If metric is using NAGIOS_ACTUAL_HOST_CERT
and NAGIOS_ACTUAL_HOST_KEY
, it uses default NAGIOS_HOST_CERT
and NAGIOS_HOST_KEY
, regardless of whether ROBOT_CERT
and ROBOT_KEY
are defined.
Default ports are defined in Super POEM. If metric has any of the default ports in its configuration, the tool will check if any endpoint has that port defined as an extension in topology or as overridden value in POEM. If there is, the configuration would look like this (e.g. GRAM_PORT
with default value 2119):
-p {{ .labels.gram_port | default "2119" }}
That way endpoints with overrides will use their values, and those that do not, will use the default value of 2119.
In case of extensions, special values from the topology (e.g. info_hostdn
), overridden attributes and/or parameters, the checks are configured so that they can make use of all the labels created in entities' definitions.
If an attribute that is extension has a value of 0
or 1
, attribute's value is considered to be a flag: the value than marks that the flag should be used in probe execution. If it is not defined, the flag is simply not used.

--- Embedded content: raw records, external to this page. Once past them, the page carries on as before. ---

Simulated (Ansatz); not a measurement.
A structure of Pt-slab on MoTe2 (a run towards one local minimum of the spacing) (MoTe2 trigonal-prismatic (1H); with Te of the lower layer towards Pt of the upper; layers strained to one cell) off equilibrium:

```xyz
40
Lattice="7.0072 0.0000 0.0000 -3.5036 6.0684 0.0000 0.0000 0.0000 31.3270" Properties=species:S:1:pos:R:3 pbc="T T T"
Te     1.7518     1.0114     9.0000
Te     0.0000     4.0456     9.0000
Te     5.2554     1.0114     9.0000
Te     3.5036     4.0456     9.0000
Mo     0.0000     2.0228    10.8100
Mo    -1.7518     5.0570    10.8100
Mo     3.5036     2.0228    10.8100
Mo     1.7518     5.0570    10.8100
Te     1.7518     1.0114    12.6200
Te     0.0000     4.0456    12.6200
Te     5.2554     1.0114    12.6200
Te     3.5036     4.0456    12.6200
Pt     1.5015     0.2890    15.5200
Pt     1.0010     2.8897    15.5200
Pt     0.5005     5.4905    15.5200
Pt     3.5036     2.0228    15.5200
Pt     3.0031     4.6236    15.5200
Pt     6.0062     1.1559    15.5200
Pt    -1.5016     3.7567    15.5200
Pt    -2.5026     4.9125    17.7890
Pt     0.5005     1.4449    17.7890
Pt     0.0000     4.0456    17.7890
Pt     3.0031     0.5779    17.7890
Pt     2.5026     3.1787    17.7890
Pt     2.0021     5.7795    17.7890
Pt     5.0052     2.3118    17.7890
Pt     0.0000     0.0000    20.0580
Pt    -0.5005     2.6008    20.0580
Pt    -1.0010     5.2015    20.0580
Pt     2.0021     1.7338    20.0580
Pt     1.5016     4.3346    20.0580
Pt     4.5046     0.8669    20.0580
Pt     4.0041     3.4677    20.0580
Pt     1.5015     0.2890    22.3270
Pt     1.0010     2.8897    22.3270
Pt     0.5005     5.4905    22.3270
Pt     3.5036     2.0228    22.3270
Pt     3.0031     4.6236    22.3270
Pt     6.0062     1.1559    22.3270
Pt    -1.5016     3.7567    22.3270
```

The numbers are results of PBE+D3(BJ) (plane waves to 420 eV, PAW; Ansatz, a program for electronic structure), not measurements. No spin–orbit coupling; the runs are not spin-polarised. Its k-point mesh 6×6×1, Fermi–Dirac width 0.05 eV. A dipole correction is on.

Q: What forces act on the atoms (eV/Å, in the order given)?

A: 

Any extension ending in _URL
, if not defined in the topology, would fall back to value defined in info_URL
, except for two attributes used for webdav/xrootd endpoints: ARGO_WEBDAV_OPS_URL
and ARGO_XROOTD_OPS_URL
, which must be defined in the topology.
In Sensu, event is the context containing information about the entity running the check and the corresponding check result. Sensu scheduler runs checks on certain entities based on their subscriptions. Events are automatically processed by Sensu using handlers, filters and pipelines.
Tenants with publish
flag in the configuration file send the metric results to ARGO AMS Publisher. For those tenant, scg-reload.py
tool creates publisher-handler
which takes care of that. Handlers consume event data via stdin. The definition of the said handler looks like this:
{
"metadata": {
"name": "publisher-handler",
"namespace": "TENANT1"
},
"type": "pipe",
"command": "/bin/sensu2publisher.py"
}
publisher-handler
takes in event output data and sends it further to sensu2publisher.py
tool, which then prepares it for ARGO AMS Publisher.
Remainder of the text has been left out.